Monday, December 9, 2019

MEMENTO: AN ANTHOLOGICAL EXHIBITION BY TOMÁS OCHOA

I visited the Museum of Latin American Art. Tomas Ochoa’s exhibition known as Memento: An Anthropological Exhibition really caught my attention. Tomas Ochoa. Was born in Ecuador but lives and works in Columbia today. His work captures the anthropological view of the various effects on the local landscape and its inhabitants. He shows how he is interested in the symbolic change in the environment that is shown in these landscapes.
The entire exhibit consisted of sixteen large panels that depicted Columbia’s landscape, architecture, and people. They were all done in the same medium (gunpowder on canvas), being black and white, and all were very large. The particular work that I liked was a landscape and was 94 1/2 inches by 189 inches. It was on a wall all by itself with no other works near it. The piece is a polyptych which is a painting, typically an altarpiece, consisting of more than three leaves or panels joined by hinges or folds. This particular piece was cut into four vertical panels and the entire image in itself was horizontal. This piece shows a river or a stream intersecting with trees and the forest in nature. I believe the artist is trying to show how nature appears to him where he lives using an uncommon medium.

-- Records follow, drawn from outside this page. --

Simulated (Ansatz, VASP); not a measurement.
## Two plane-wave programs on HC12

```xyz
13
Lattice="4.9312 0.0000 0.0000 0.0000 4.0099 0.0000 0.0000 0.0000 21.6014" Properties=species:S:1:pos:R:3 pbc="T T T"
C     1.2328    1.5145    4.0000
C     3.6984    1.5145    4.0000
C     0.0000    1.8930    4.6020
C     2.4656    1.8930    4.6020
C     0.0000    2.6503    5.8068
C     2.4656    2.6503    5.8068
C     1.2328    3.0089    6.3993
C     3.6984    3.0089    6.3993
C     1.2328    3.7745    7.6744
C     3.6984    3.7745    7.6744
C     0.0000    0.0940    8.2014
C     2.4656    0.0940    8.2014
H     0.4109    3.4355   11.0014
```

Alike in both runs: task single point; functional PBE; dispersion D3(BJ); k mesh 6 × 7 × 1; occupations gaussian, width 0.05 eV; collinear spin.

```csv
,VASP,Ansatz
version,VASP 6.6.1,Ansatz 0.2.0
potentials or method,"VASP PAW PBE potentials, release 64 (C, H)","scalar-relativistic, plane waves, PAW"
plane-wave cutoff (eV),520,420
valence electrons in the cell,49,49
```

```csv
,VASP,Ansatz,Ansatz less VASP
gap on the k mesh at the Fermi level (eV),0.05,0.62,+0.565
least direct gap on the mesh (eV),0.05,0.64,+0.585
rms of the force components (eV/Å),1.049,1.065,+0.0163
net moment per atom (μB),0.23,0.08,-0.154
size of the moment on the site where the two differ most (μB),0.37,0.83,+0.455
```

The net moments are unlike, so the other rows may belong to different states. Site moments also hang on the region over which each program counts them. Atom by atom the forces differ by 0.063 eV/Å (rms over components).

I really like this piece and how it looks like a black and white photograph. I also enjoy anytime of landscape pieces in general because that is what I like to create as well. It was very interesting to see just how much detail went into this piece. It was interesting to look at both close up and far away. Different things were seen and noticed at different depths the more I looked at it. This could almost be similar to a half toned image in printmaking with the scene composed of a bunch of tiny dots. I really enjoyed seeing this on such a large scale and it makes me want to do bigger prints.